From: Ming Lei <tom.leiming@gmail.com>
To: Bernd Schubert <bernd@niova.io>
Cc: Ming Lei <ming.lei@redhat.com>,
fuse-devel@lists.linux.dev, Joanne Koong <joannelkoong@gmail.com>,
io-uring <io-uring@vger.kernel.org>, Jens Axboe <axboe@kernel.dk>,
Pavel Begunkov <asml.silence@gmail.com>,
Miklos Szeredi <miklos@szeredi.hu>
Subject: Re: fuse/io-uring: Proposal to support pBuf in additon to kBuf
Date: Fri, 17 Apr 2026 22:35:38 +0800 [thread overview]
Message-ID: <aeJFOmvCF3ArL9iq@fedora> (raw)

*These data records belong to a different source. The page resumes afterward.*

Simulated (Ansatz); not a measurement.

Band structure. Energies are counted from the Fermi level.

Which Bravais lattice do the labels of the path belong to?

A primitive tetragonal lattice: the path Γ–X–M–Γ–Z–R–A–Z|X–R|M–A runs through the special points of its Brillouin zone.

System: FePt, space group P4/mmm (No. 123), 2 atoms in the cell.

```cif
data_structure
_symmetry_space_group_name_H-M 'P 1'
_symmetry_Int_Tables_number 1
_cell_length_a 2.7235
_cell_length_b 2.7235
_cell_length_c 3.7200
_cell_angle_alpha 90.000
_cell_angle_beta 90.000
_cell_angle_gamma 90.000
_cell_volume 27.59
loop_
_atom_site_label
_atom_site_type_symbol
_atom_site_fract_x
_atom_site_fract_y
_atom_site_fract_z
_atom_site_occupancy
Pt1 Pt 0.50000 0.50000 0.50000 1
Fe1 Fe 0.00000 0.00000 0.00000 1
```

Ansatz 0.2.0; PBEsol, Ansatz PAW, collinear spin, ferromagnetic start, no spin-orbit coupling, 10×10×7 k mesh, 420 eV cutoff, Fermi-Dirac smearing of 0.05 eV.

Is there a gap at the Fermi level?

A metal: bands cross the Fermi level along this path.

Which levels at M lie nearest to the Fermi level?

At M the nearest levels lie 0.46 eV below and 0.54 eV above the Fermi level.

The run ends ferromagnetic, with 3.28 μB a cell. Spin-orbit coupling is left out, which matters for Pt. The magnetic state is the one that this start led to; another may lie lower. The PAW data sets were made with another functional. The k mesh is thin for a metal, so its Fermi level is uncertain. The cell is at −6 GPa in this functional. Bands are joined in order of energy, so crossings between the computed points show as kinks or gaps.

In-Reply-To: <55db9a65-4408-42d2-8958-3bf3aa79d554@niova.io>
On Thu, Apr 16, 2026 at 09:13:41PM +0200, Bernd Schubert wrote:
>
>
> On 4/16/26 17:48, Ming Lei wrote:
> > On Thu, Apr 16, 2026 at 04:46:01PM +0200, Bernd Schubert wrote:
> >> Hi Ming,
> >>
> >> On 4/16/26 15:49, Ming Lei wrote:
> >>> Hi Bernd,
> >>>
> >>> On Tue, Apr 14, 2026 at 5:33 AM Bernd Schubert <bernd@niova.io> wrote:
> >>>>
> >>>> Hi Joanne, et al,
> >>>>
> >>>> this is a bit of duplication of the discussion we had before, but I was
> >>>> badly distracted with other work and also switching employer - didn't
> >>>> manage to reply [1].
> >>>>
> >>>>
> >>>> I'm still not too happy about kBuf and its restriction of locked-only
> >>>> memory. Right now I'm reviewing your patches from the view of what needs
> >>>> to be done for ublk (for my current employer) and also for fuse to
> >>>> support different buffer sizes. Let's say fuse only support kBuf and its
> >>>> restriction of pinned memory, I think we would be forced to add support
> >>>> for different buffer sizes to the current ring-entry-provides-the-buffer
> >>>> and the new kBuf interface - from my point of view code dup.
> >>>> If we would allow pBuf for fuse, we could put the current
> >>>> 'ring-entry-provides-the-buffer' interface into maintenance mode and
> >>>> support new features with the new interface only. I know you disagree on
> >>>> using pBuf [1] with the argument that userspace could free the buffer.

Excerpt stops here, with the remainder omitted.